AgentInbox Event Bus Backend Design
This document defines the next-step event bus architecture for AgentInbox.
The goal is not to turn AgentInbox into a general-purpose broker.
The goal is to separate three concerns that are currently too tightly coupled:
- source ingress
- event retention and consumer offsets
- inbox delivery for local agents
Why This Refactor Exists
The current implementation keeps one source-level checkpoint for each hosted source.
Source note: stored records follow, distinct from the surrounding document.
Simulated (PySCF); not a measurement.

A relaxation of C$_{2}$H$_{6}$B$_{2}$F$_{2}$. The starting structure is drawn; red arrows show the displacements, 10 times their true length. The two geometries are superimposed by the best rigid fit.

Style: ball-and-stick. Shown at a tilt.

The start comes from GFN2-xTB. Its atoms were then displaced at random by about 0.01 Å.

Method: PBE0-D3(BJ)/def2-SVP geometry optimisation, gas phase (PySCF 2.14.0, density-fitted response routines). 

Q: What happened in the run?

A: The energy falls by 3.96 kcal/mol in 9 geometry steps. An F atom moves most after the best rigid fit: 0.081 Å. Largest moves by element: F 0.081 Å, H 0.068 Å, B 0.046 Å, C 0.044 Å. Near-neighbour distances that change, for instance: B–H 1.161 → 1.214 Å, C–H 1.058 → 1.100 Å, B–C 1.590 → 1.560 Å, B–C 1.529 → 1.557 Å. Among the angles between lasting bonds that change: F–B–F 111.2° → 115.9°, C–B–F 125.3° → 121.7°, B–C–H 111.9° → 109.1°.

That is enough to prove shared source hosting, but it is not enough to model independent consumers on top of the same source.
Today:
- one source has one consumption position
- multiple subscriptions on the same source share that position
- later subscriptions can miss earlier source events
The new design changes that:
- source ingress position remains source-level
- subscription consumption position becomes subscription-level
- one source can safely feed multiple independent subscriptions
This is closer to Kafka, JetStream, and other mature event log systems.
Goals
- keep
AgentInboxas the shared ingress and delivery layer - define a backend abstraction that can support:
- embedded SQLite today
- JetStream later
- Kafka later
- a future Rust implementation later
- keep product vocabulary close to
AgentInbox - keep backend semantics close to mature stream systems
- support one source feeding multiple subscriptions with independent cursors
- support replay and backfill without re-polling the external source
Non-Goals
- do not expose Kafka partitions or broker administration directly in the main
AgentInboxAPI - do not replace
Inboxwith generic queue terminology everywhere - do not make the backend abstraction responsible for source-specific delivery
- do not push runtime task semantics into the backend
Vocabulary
Use two layers of terms on purpose.
Product Vocabulary
Source- external ingress source, such as a GitHub repo
Subscription- agent-specific filtered consumer on top of a source
Inbox- agent-facing inbox destination
InboxItem- item delivered to an inbox after subscription matching
DeliveryHandle- outbound reply/update target
Backend Vocabulary
Stream- append-only event log for one source
StreamEvent- one normalized source event written once into the stream
Consumer- backend consumer identity for one subscription
Offset- consumer progress in the stream
Mapping
- one
Sourcemaps to one backendStream - one
Subscriptionmaps to one backendConsumer - one
StreamEventcan produce zero, one, or manyInboxItems InboxItemack is not the same thing as backend offset commit
Target Architecture
The refactor should separate the runtime into three pipelines.
1. Source Ingress
Responsibilities:
- host the external subscription or poll loop
- normalize source-native payloads into
StreamEvent - append them to the backend
- advance only the source ingress checkpoint
Source ingress does not fan out directly to inboxes.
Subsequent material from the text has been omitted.